The Mast-Head: School Projects
This week, amid juggling pre-election stories, it has been project time in the Rattray household. Evvy, our sixth grader, volunteered to make one of the party games for a school Halloween party, and so, after spending Tuesday trying to make sense of campaign finance reports, I raced home with a slab of builder’s blue foam.
We were to have started on the project Monday evening, but Evvy got the green light to go with her grandfather to see the pumpkins at the Bridgehampton Lions Club contest then get dinner. Instead, we set to it a day late. Truth was, her celebration was not for a couple of days, but she said it was due early.

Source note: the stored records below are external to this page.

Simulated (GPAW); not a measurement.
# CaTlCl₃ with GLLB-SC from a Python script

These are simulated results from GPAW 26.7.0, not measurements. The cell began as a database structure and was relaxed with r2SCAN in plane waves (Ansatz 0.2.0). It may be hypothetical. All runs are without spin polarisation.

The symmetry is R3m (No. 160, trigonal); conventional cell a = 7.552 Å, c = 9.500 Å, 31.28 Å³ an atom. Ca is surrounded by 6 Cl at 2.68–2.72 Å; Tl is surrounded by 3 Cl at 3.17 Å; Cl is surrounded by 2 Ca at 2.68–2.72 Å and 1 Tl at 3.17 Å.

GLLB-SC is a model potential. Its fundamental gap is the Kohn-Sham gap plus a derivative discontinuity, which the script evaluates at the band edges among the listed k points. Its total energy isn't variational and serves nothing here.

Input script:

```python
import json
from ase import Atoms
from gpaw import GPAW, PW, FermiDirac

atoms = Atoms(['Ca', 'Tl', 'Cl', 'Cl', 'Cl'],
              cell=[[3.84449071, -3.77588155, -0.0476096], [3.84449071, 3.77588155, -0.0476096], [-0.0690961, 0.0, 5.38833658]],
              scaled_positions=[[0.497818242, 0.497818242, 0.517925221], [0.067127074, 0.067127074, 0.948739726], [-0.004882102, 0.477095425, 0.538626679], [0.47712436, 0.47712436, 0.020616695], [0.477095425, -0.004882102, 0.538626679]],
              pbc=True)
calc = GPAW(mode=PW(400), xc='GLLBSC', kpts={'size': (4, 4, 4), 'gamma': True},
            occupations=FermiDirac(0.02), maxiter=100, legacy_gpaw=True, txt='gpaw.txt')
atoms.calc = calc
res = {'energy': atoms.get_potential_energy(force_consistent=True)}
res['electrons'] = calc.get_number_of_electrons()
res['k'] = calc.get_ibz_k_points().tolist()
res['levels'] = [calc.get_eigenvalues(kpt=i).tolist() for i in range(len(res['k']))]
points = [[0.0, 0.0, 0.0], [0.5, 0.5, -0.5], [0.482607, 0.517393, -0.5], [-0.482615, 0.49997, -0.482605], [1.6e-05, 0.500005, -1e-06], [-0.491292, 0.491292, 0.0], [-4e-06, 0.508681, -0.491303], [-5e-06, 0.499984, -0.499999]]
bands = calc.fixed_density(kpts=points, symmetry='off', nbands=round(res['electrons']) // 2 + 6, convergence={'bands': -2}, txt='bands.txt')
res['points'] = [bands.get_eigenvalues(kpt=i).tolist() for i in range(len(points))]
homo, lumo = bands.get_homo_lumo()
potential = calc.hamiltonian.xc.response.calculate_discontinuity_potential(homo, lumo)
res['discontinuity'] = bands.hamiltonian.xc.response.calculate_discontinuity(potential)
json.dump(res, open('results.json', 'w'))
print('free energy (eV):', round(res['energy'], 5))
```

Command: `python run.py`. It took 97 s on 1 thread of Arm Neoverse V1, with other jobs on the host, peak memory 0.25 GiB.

She is calling the game Poke the Ghosts and Pumpkins, and, as best I understand it, kids in the lower grades at her school will choose from among a grid of 50 paper-covered
plastic cups, each ripping through one to discover a prize. Other sixth graders are filling the cups and capping them; our part is making a large foam grid to hold it all.
As I write, I am waiting for her to get out of bed to see about painting it. After spending about two hours the night before helping her mark out lines on the foam and then cut 50 holes with a drywall saw, the enclosed porch where we went at it was filled with tiny pieces of blue debris. Ellis, our 5-year-old, who lost a first tooth later that night, took each of the leftover circles of foam and assembled them into a rectangle by the front door. It was an “app,” he said, as in something one would use on an iPhone.
One of the pleasures, if hectic after a long day, of being a parent is helping with school projects. Of course, the eternal question is how much to do and how much to leave to the child. Evvy, to her credit, sawed at the foam board until her arm got tired. I took over then and finished up. And Ellis never stopped taking the pieces for his app.
Then I vacuumed. And I’ll probably end up driving the thing to school. That will be part of the project, too.